Architecture¶
Package Map¶
fplx/
├── api/
│ └── interface.py FPLModel orchestrator
│
├── core/
│ ├── player.py Player dataclass
│ ├── squad.py Squad + FullSquad dataclasses
│ └── matchweek.py Gameweek context
│
├── data/
│ ├── loaders.py FPL API client + caching
│ ├── vaastav_loader.py Historical dataset loader (vaastav/Fantasy-Premier-League)
│ ├── double_gameweek.py DGW detection, timeseries aggregation, prediction scaling
│ ├── tft_dataset.py Panel dataset builder for TFT
│ ├── news_collector.py Per-gameweek news snapshot persistence
│ └── schemas.py Pydantic validation schemas
│
├── evaluation/
│ ├── metrics.py InferenceMetrics + OptimizationMetrics accumulators
│
├── inference/
│ ├── hmm.py Scalar HMM: Forward, FB, Viterbi, Baum-Welch
│ ├── kalman.py 1D Kalman Filter with adaptive noise + RTS smoother
│ ├── multivariate_hmm.py Position-specific MV-HMM with diagonal Gaussian emissions
│ ├── enriched.py Feature-rich ridge predictor + semi-variance
│ ├── tft.py TFT forecaster wrapper (quantile predictions)
│ ├── fusion.py Inverse-variance weighting
│ └── pipeline.py Per-player orchestrator with signal injection
│
├── selection/
│ ├── constraints.py FormationConstraints, BudgetConstraint, TeamDiversityConstraint
│ ├── optimizer.py TwoLevelILPOptimizer + GreedyOptimizer
│ ├── lagrangian.py LagrangianOptimizer (subgradient dual ascent on budget constraint)
│ └── base.py BaseOptimizer ABC
│
├── signals/
│ ├── news.py Text → availability / minutes_risk / confidence
│ ├── fixtures.py Fixture difficulty + congestion signals
│ └── stats.py Weighted statistical scoring
│
├── timeseries/
│ ├── transforms.py Rolling, lag, EWMA, trend, consistency
│ └── features.py FeatureEngineer pipeline (40+ features)
│
└── utils/
├── config.py Nested Config with dot-notation access
└── validation.py Data quality checks + imputation
scripts/
├── backtest_season.py Full walk-forward backtest (inference + optimization)

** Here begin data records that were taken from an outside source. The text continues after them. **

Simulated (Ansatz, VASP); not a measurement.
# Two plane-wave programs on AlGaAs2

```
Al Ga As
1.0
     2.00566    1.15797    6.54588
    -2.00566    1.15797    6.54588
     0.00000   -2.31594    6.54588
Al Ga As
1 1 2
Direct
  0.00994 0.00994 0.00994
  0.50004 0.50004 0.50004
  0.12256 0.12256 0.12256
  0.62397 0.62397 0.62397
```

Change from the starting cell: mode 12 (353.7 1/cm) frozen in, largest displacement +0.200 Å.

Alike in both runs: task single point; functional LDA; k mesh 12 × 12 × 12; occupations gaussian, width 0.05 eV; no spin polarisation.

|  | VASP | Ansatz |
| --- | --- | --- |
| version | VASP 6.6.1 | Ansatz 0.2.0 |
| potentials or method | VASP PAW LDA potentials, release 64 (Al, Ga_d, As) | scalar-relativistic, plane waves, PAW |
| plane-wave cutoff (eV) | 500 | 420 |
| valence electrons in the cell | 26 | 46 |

├── train_tft.py TFT training script
└── fetch_live_gw.py Live gameweek deployment (FPL API → squad selection)
Two-Level ILP Architecture¶
The optimizer solves a single joint problem for both squad and lineup:
Level 1: 15-player squad (s_i ∈ {0,1})
├── Budget ≤ £100m (applied to squad, not lineup)
├── Position quotas: 2 GK, 5 DEF, 5 MID, 3 FWD
└── Team diversity: max 3 from any club
Level 2: 11-player lineup (x_i ∈ {0,1}, x_i ≤ s_i)
├── Lineup size = 11
├── 1 GK, 3–5 DEF, 2–5 MID, 1–3 FWD
└── Objective: max Σ (μ̂_i − λ·ρ_i) · x_i
where ρ_i = sqrt(σ̂²_i) (mean-variance) or ρ_i = σ̂⁻_i (semi-variance).
Double Gameweek Handling¶
DGW handling has a single entry point in the data layer:
graph LR
RAW[Per-fixture rows] --> AGG[aggregate_dgw_timeseries\nauto-called in build_player_objects]
AGG -->|one row / GW\npoints_norm| INF[Inference pipeline\nDGW-agnostic]
INF -->|per-fixture E[P], Var| SC[scale_predictions_for_dgw\n× n_fixtures before ILP]
SC --> ILP[Two-Level ILP]
Inference components never see raw multi-row DGW data. The only DGW-aware step after the data layer is the ILP scaling call.
Lazy Initialization¶
All components use the @property pattern — instantiated on first access:
@property
def data_loader(self):
if self._data_loader is None:
self._data_loader = FPLDataLoader(**self.config.get("data_loader", {}))
return self._data_loader
Execution Paths¶
graph TD
FIT["fit()"] --> CHECK{model_type?}
CHECK -->|inference| PIPE["PlayerInferencePipeline per player"]
CHECK -->|baseline / xgboost| LEG["FeatureEngineer + Model.predict()"]
PIPE --> BLEND["Enriched+MV-HMM blend → E[P], Var[P], DR"]
LEG --> EP["expected_points only"]
BLEND --> DGW["DGW scaling"]
EP --> OPT["TwoLevelILPOptimizer.solve()"]
DGW --> OPT
OPT --> SQUAD["FullSquad (15 players + 11-player lineup)"]